NISSAN has offered few reasons for buyers to step up from a loaded Altima to the Maxima the last few years. Many of the same features and much of the same performance and design panache in the Maxima could be had with its less expensive sibling. There was no 2015 Maxima, and what 2014 models remained were sold to loyalists (and there are many) — until the 2016 models arrived this summer.

The new Maxima, now in its eighth generation, makes a stronger argument for paying the extra cash, at least for those who find its design attractive. Lovers will love; haters will hate here. The Nissan Murano’s floating roof treatment has been installed, and so has a grille that wouldn’t look out of place on a locomotive from the future. Nissan designers must be trying to out-French their partner Renault.

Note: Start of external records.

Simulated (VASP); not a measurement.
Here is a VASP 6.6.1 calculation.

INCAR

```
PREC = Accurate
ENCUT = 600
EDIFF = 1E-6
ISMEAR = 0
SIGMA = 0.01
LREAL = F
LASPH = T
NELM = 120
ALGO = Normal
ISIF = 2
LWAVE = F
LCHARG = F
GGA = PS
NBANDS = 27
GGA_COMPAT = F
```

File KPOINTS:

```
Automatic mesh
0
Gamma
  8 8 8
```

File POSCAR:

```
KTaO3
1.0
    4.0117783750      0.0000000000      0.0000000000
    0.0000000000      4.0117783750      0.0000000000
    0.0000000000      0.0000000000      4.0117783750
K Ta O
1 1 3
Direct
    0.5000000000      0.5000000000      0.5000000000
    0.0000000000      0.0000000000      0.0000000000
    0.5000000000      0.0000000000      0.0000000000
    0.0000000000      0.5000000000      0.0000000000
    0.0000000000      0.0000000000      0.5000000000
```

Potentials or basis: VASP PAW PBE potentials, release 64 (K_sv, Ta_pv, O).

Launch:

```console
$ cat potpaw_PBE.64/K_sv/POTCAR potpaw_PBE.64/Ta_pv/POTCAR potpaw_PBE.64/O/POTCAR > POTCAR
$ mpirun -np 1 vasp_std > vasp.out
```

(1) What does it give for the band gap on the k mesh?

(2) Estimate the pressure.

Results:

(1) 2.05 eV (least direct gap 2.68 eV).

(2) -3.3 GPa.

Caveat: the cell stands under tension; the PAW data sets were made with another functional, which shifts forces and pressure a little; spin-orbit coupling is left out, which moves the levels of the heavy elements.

Maxima’s attitude harks back to Generation 3, the one first marketed as a four-door sports car (4DSC is embossed in the boomerang head and taillamps). The car is a bit longer and lower now, and the silhouette makes the car look more menacing. In the SR trim, the car gets a performance-oriented suspension, but it has no sunroof, which helps lower the center of gravity and raises structural rigidity (up 25 percent for 2016).

The Maxima has five trim levels; none have option packages. All run with a heavily revised 300-horsepower 3.5-liter V6 with 261 pound-feet of torque. The front-wheel drive is powered by a continuously variable transmission that feels remarkably like a geared box — most of the time.